[GSoC 2020] Automatic Detection of Parallel Compilation Viability

[Giuliano Belinassi <giuliano.belinassi@usp.br>]

Hi, all

I want to propose and apply for the following GSoC project: Automatic
Detection of Parallel Compilation Viability.

https://www.ime.usp.br/~belinass/Automatic_Detection_of_Parallel_Compilation_Viability.pdf

Feedback is welcome :)

Here is a markdown version of it:

**Automatic Detection of Parallel Compilation Viability**

[Giuliano Belinassi]{style="color: darkgreen"}\
Timezone: GMT$-$3:00\
University of São Paulo -- Brazil\
IRC: giulianob in \#gcc\
Email: [`giuliano.belinassi@usp.br`](mailto:giuliano.belinassi@usp.br)\
Github: <https://github.com/giulianobelinassi/>\
Date:

About Me Computer Science Bachelor (University of São Paulo), currently
pursuing a Masters Degree in Computer Science at the same institution.
I've always been fascinated by topics such as High-Performance Computing
and Code Optimization, having worked with a parallel implementation of a
Boundary Elements Method software in GPU. I am currently conducting
research on compiler parallelization and developing the
[ParallelGcc](https://gcc.gnu.org/wiki/ParallelGcc) project, having
already presented it in [GNU Cauldron
2019](https://www.youtube.com/watch?v=jd6R3IK__1Q).
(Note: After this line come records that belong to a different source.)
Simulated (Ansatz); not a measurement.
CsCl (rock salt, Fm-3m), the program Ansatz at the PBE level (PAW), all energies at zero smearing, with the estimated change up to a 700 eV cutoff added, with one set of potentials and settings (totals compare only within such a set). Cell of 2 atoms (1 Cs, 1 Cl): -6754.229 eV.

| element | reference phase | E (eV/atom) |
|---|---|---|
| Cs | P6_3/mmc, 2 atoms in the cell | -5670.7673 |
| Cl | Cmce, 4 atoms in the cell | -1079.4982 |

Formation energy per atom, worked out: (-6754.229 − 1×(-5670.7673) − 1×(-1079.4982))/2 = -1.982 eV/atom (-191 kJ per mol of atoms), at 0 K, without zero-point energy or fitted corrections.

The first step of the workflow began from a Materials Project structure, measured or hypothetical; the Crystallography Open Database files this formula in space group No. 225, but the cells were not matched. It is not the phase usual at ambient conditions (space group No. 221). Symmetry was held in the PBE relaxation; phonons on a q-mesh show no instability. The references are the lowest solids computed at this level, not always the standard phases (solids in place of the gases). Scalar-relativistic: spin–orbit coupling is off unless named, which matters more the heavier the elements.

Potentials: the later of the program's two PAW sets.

**Skills**: Strong knowledge in C, Concurrency, Shared Memory
Parallelism, Multithreaded Debugging and other typical programming
tools.

Brief Introduction

In [ParallelGcc](https://gcc.gnu.org/wiki/ParallelGcc), we showed that
parallelizing the Intra Procedural optimizations improves speed when
compiling huge files by a factor of 1.8x in a 4 cores machine, and also
showed that this takes 75% of compilation time.

In this project we plan to use the LTO infrastructure to improve
compilation performance in the non-LTO case, with a tradeoff of
generating a binary as good as if LTO is disabled. Here, we will
automatically detect when a single file will benefit from parallelism,
and proceed with the compilation in parallel if so.

Use of LTO

The Link Time Optimization (LTO) is a compilation technique that allows
the compiler to analyse the program as a whole, instead of analysing and
compiling one file at time. Therefore, LTO is able to collect more
information about the program and generate a better optimization plan.
LTO is divided in three parts:

-   *LGEN (Local Generation)*: Each file is translated to GIMPLE. This
    stage runs sequentially in each file and, therefore, in parallel in
    the project compilation.

-   *WPA (Whole Program Analysis)*: Run the Inter Procedural Analysis
    (IPA) in the entire program. This state runs serially in the
    project.

-   *LTRANS (Local Transformation)*: Execute all Intra Procedural
    Optimizations in each partition. This stage runs in parallel.

Since WPA can bottleneck the compilation because it runs serially in the
entire project, LTO was designed to produce faster binaries, not to
produce binaries fast.

Here, the proposed use of LTO to address this problem is to run the IPA
for each Translation Unit (TU), instead in the Whole Program, and
automatically detect when to partition the TU into multiple LTRANS to
improve performance. The advantage of this approach is:

-   It can generate binaries as good as when LTO is disabled.

-   It is faster, as we can partition big files into multiple partitions
    and compile these partitions in parallel

-   It can interact with GNU Make Jobserver, improving CPU utilization.

Planned Tasks

I plan to use the GSoC time to develop the following topics:

-   Week \[1, 3\] -- April 27 to May 15:\
    Update `cc1`, `cc1plus`, `f771`, ..., to partition the data after
    IPA analysis directly into multiple LTRANS partitions, instead of
    generating a temporary GIMPLE file.

-   Week \[4, 7\] -- May 18 to June 12:\
    Update the `gcc` driver to take these multiple LTRANS partitions,
    then call the compiler and assembler for each of them, and merge the
    results into one object file. Here I will use the LTO LTRANS object
    streaming, therefore it should interact with GNU Make Jobserver.

-   Week 8 -- June 15 to 19: **First Evaluation**\
    Deliver a non-optimized version of the project. Some programs ought
    to be compiled correctly, but probably there will be a huge overhead
    because so far there will not be any criteria about when to
    partition. Some tests are also planned for this evaluation.

-   Week \[9, 11\] -- June 22 to July 10:\
    Implement a criteria about when to partition, and interactively
    improve it based on data.

-   Week 12 --- July 13 to 17: **Second Evaluation**\
    Deliver a more optimized version of the project. Here we should
    filter files that would compile fast from files that would require
    partitioning, and therefore we should see some speedup.

-   Week \[13, 15\] --- July 20 to August 10:\
    Develop adequate tests coverage and address unexpected issues so
    that this feature can be merged to trunk for the next GCC release.

-   Week 16: **Final evaluation**\
    Deliver the final product as a series of patches for trunk.